Damn. My opening gambit has been destroyed. I haven’t been called a ripper on this here blog. The good folks at Plush home base (Hi Kat and Matt!) have called me that everywhere else but here. The epithet was used in every piece of blurbage but here. I was depending on it. What do I do?

So I’ve shipped the family to the Balticum to be able to be in Moers. They’re lounging on the beach, I could be there too. Wiggling my toes in the sand. Instead the stage is set. Sausages are roasting around me. Cables are curling their way from the stage through my feet to the feed. Have you tuned in already? http://www.plushmusic.tv/moers

Heavy security men are jealously guarding the entrances. I do not know if I can possibly overcome them to do my duty. Shed a tear for me if I can’t. The stream will continue regardless.
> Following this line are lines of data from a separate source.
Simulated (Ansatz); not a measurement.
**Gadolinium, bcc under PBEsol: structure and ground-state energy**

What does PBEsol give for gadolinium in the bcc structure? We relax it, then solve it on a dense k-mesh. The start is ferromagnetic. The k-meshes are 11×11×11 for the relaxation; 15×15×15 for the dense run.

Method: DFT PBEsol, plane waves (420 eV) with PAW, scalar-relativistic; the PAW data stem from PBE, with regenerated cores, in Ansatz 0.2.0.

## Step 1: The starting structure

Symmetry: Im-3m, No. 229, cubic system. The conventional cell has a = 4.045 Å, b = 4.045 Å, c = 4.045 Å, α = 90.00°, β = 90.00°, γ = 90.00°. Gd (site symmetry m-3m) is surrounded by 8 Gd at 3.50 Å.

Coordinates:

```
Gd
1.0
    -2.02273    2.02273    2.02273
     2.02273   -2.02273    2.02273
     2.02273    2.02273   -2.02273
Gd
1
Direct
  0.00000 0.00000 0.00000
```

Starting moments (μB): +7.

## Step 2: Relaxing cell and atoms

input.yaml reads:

If this were 1970, I’d be ecstatic. I take it you know Garbarek’s Afric Pepperbird with Terje Rypdal on guitar? If you don’t, get it. It rips. Get it online, don’t leave the stream. Well, I’ve not been a follower of Rypdal’s music in recent years, I must admit, but somehow the fact that Ståle Storløkken (from Supersilent, one of the most exciting groups right now) is one of three soloists gives me high hopes. There’s also a big band, which buries my high hopes. Let’s see who wins.

I must get to know the lay of the land first, I don’t feel I’m here yet.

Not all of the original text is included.